WHAT DID WE EXPERIMENT WITH?
Ughh it’s Friday afternoon, and you’re knee deep in spreadsheets changing and extracting arbitrary values so that you can pass some data onto someone else, who lets face might be doing the same thing. Only a few more hours and you can be free – except you can’t, not until this is done because your line manager ‘really needs’ them for first thing Monday morning. The worst part is that it’s the same job as last week and the week before that… and the week before that. Furthermore, these spreadsheets seem to be getting bigger and requested more frequently. Let’s face it, the reason you’ve left it until Friday is that you can’t bear doing it again. You dream of your next job, maybe someone else will have to do this sort of work, and you can concentrate on what your good at.

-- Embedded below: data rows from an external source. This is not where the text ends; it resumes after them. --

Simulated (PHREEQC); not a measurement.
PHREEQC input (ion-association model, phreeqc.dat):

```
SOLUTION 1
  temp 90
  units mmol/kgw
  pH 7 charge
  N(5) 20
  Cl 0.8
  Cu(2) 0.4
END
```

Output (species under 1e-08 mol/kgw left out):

Sound familiar? This is more common than you think.
The problem with this sort of work, other than morale, is that it just doesn’t scale and it costs more than you think. When these tasks get bigger the person’s ability to churn through them stays the same, in the short/medium term this results in longer lead times with more resource needed and potentially with the quality of other work being affected. In the long run, this could mean missed project deadlines and an inability to take on new and more exciting tasks.
WHAT DID WE DO?
The SAGE Research Methods Editorial (SRM) team approached us to help with this problem. They have a goal of commissioning 500-800 case studies a year to be published on the SRM platform which means sending out approx 50,000-80,000 emails to achieve this. We sat down with them to see if we could help automate parts of their process and help alleviate some pain points.
HOW DID WE DO IT?
Step 1: Understanding workflow
Our first job was to really understand their workflow by spending a morning with the team talking through and listing out what they did, why they did it and how they did it. Many Post-its (Other brands are available), coffee and questions later we had mapped out the process the team goes through for generating leads.
The process turned out to be very manual with the team downloading a tonne of article data, then sifting through that data to try and find relevant articles. Once they identify the relevant articles, the team aim to send personalised emails to each one so which can involve a lot of hunting around the data looking for first names.
This ‘understanding’ step is the most key as we wanted to build something that actually helped, not something we assumed would help and then never got used.
Step 2: Identify IPOs (Ideas, Pain Points and Opportunities)
During the workshop, we talked a lot about high effort/time-consuming tasks and how we could potentially help. However, it wasn’t until we went away that we could really examine and propose areas where we could benefit. We identified 5 areas which we thought we could help. We then asked the SRM team to tell us which would save them the most time and effort:
Auto download articles from API
Build a Machine Learning model to filter relevant articles.
Author Name finding (data cleaning)
Remove authors who have already been emailed
Knowing we only had a few weeks to work on this, we didn’t want to take on too much and risk not delivering or helping at all so we asked the team which of the above would provide the most relief. They decided on filtering articles and name finding.
Step 3: Build
With this in mind, we went about prototyping. Using MS Flow and MS Teams, we created a workflow where the SRM could easily article data they download into a folder which would then be automatically processed.
Using Flow, we could pass the data in a serverless function which would manipulate the data as we needed and then output it again.
It turned out that for most authors, their name was somewhere in the article data, it was just a case of hunting it down, parsing lots of text and running some interesting regular expressions.
With this approach, we managed to cut down about 4-6 man hours per week into approx. 10-30 seconds.
Article filtering turned out to be a bit more tricky. Ian Mulvany went about building a machine learning model which we trained using the abstracts from previous successful commissioned articles. We applied supervised machine learning techniques and parsed the abstract through Spacy Entity recognition models to help identify scientific phrases and words. From this, we could then try to infer if an article fell within the remit that the team wanted.
From a small amount of data that the team started to collect over previous weeks we were getting about 60% probability that an article fell within the remit. This was quite positive but currently not very useful at this point in time so we advised the team to keep their data so we can continue training the model. With more data, the probability will increase until it becomes a usable product. From there, we can then tweak the algorithm further.
MORE IDEAS AND WHAT DID WE LEARN?
The whole process was really interesting for both the Tech Lab and the SRM team. It was eye-opening – for both teams! – to see how much work actually goes into generating the leads.
It was also interesting to see how much time could be saved from a ‘first-pass’ and a small amount of code. As a result, we’re aiming to revisit the project with the SRM team in a few months to help them further and hopefully implement the article and unique email filtering workflow.
We’ll also be working with other teams within SAGE to help them with their processes.
Thanks to Kasia Figiel and the rest of the SRM Editorial team for letting us mess with their workflow!